I will have to stop now for want of more room. Tell Henry I got his letter but I think this will have to answer for both of your letters when times are so hard. Give my love to all of our folks and Henry and accept of this from your affectionate brother, D. M. Moore.

Write soon both of you.

1863: Amos Reeves to A. E. McClane

I could not find an image of Amos but here is one of Henry Benjamin Davis who served in the 64th Illinois and was killed at Marietta, Georgia, in August 1864. (Ancestry.com)

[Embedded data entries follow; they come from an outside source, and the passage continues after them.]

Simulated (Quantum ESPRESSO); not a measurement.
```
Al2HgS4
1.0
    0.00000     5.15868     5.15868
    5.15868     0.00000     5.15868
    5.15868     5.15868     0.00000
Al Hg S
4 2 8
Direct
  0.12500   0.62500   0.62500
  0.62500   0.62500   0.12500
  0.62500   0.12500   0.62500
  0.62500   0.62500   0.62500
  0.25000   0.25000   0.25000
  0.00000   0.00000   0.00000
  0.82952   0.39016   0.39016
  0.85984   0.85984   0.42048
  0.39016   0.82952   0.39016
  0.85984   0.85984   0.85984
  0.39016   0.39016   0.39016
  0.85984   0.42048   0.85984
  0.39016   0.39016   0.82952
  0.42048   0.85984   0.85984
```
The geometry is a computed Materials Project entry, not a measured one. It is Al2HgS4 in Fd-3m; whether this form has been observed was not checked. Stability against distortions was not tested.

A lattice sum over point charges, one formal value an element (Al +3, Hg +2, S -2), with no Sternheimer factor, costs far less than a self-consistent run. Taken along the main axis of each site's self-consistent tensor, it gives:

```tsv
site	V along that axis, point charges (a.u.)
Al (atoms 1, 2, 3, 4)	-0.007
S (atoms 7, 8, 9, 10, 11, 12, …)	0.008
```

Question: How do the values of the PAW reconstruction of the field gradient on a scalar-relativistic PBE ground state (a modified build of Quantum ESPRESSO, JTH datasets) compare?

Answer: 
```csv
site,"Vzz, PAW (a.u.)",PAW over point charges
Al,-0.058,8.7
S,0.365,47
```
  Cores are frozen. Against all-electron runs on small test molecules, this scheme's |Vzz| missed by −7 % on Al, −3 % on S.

The following remarkable letter was written by Amos Reeves (1835-Aft1910) of Sterling, Whiteside county, Illinois, who enlisted as a private in Co. B of the 64th Illinois Infantry (“Yates’ Sharpshooters”) in November 1861. In his four-page letter to his cousin, Amos tells the tale of his capture along with James Fitzgerald of his company by Gen. Philip Roddey’s guerrillas in northwest Alabama on 29 May 1863. For the next several weeks the captives were shuffled under guard from one Confederate encampment to another while Amos says he tried “to make the best of a bad bargain.”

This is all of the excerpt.